Let me explain why, after half a lifetime writing for newspapers, I should suddenly enter a world with which I am almost completely unfamiliar, launch a web site and turn my weekly wine column into something called a blog (what an awful word).
I am doing so because I am no longer needed.
It's all to do with age.
Not mine but with a time in our history when newspapers have become more interested in serving their shareholders than their readers.
Today they are driven as much by corporate accountants in offices here and overseas as the editors who used to call the tune.
The function of the number-crunchers is to cut costs. And the most simple and obvious way of doing that is to get rid of staff and then to knock off columnists who provide much of the comment, the colour and the interest in the various newspapers in their chains.
The answer is then to replace these people and their multiplicity of views with a single, syndicated columnist.
That, anyway, has been the case with wine columnists contracted in New Zealand to write for regional newspapers owned by the Australian-owned Fairfax group.
I was one of them.
Our replacement is John Saker wine editor of Fairfax's flagship lifestyle magazine in New Zealand, who now writes a fortnightly one-size-fits-all column for the group's six regional newspapers (on alternate weeks the space is filled with a beer column)..
John is a good bloke and an accomplished writer, but he, or anyone else placed in the same position, can never match the diversity of opinion or the local/regional content provided for readers of the various newspapers under the old arrangement.

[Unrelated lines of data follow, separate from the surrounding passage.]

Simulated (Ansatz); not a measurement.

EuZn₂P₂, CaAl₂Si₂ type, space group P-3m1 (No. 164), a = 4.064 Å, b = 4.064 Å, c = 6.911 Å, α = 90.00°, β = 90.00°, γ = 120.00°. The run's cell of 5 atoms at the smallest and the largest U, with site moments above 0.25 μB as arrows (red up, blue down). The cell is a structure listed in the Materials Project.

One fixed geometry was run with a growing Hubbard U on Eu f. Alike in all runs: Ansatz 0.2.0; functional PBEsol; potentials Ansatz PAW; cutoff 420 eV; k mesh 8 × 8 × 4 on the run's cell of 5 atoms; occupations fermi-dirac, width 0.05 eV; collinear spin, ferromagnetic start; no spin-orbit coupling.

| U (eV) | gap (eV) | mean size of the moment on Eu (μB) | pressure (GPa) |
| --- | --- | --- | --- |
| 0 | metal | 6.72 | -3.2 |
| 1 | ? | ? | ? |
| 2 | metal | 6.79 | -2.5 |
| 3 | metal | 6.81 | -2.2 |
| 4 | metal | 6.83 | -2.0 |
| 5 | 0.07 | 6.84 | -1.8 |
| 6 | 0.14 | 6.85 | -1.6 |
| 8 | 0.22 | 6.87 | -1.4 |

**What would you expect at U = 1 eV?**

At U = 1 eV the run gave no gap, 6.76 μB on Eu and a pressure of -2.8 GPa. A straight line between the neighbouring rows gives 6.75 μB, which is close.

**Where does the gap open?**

A pity. But I guess we must also face the other reality faced today by newspapers. And that is the challenge posed by the electronic media which allows me to communicate with you like this.
In a sense then I owe a debt of gratitude to the dreaded accountants and to the industry to which I gave so many years, for making me face the reality of today, and the future.
Apart from my method of communication, nothing will change.
I will continue to write in a way that everyone can understand and to shoot from the lip.
I hope you will enjoy it.
Talking of reinvention
Also born-again is the Left Field range of wines from Te Awa, taken over in 2012 by Villa Maria. Now part of the Te Awa Collection, which includes Kidnapper Cliffs, the range has been extended to include wines grown in regions other than Hawke's Bay. Each of the varietals (a sauvignon blanc, pinot gris, pinot noir, rose, chardonnay and merlot) are individually named for the various quirky creatures that now adorn their labels.
Best of the bunch: Fresh and fruity, lightly creamed Lizard Fish (pictured)
Hawke's Bay chardonnay and the soft, berried, cherried Flamingo Recluse
Marlborough pinot noir. Retail $17.95 but $14.99 is some supermarkets.